By the early 1900s, with its first graduate headmistress, Miss Margaret Lea, the school had grown and flourished, and its curriculum included Euclid and Botany. Several of the buildings we now know and use were added, and a trickle of sixth formers began to go to university. The school also had boarders.
Under the charismatic leadership of the authoress Miss Eleanor Doorly, the school introduced innovations like Form and School councils (very far-sighted for the 1920s), and many of Miss Doorly’s famous friends from the world of the arts came to speak to the girls.
During the Second World War, King’s shared its premises with girls evacuated from King Edward’s School in Camp Hill, Birmingham, with King’s girls attending in the morning and Camp Hill in the afternoon. By the end of the war, the 1944 Education Act had done away with the boarding house and direct grant pupils came to King’s High, having passed the 11+ and winning scholarships for their fees.
The school expanded greatly in the years that Miss Winifred Hare was headmistress, and by her retirement in 1970 it had over 600 pupils. By this time, university entrance was far more widely achieved by sixth formers and each year several girls won coveted Oxbridge places. This continued through Miss Leahy’s years in the 1970s and ‘80s, when the school hat became obsolete (following a vote in school council).
By the end of the twentieth century, when Mrs Anderson was headmistress, newer school subjects like Computing, Business Studies and Psychology were introduced. The school colours were changed from the old gold and black to today’s pale green and blue. Uniform was dispensed with altogether for sixth form girls.

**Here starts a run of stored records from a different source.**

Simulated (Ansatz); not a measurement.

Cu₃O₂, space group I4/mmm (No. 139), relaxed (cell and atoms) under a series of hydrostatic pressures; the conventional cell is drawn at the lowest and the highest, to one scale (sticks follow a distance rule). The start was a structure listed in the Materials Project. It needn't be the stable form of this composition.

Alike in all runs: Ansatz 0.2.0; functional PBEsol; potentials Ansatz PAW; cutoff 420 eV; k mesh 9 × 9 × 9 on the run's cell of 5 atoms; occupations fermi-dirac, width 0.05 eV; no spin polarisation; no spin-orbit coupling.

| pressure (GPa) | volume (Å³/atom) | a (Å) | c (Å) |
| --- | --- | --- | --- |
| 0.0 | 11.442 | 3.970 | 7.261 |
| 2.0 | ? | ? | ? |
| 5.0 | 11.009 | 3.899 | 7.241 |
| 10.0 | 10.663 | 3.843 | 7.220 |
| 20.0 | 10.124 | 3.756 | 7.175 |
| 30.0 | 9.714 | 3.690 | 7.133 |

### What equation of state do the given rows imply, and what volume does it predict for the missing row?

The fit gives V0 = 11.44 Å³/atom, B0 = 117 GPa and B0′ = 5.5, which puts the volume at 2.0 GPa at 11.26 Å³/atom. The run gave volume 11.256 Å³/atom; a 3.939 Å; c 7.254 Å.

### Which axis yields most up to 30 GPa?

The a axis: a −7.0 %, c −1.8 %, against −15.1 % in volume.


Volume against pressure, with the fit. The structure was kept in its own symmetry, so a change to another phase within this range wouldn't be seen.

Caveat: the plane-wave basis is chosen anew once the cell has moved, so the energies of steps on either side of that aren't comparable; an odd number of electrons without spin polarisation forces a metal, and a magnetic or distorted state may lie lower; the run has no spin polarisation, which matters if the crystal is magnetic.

During the first years of the 21st century, with Mrs Surber at the helm, the school continues to be at the forefront of girls’ education, offering wider opportunities for extra-curricular activities such as foreign exchanges, Mandarin classes, climbing and ballet lessons. In addition, an ambitious building programme is underway, with the Sixth Form Centre and ICT suite already up and running and further development planned over the next ten years.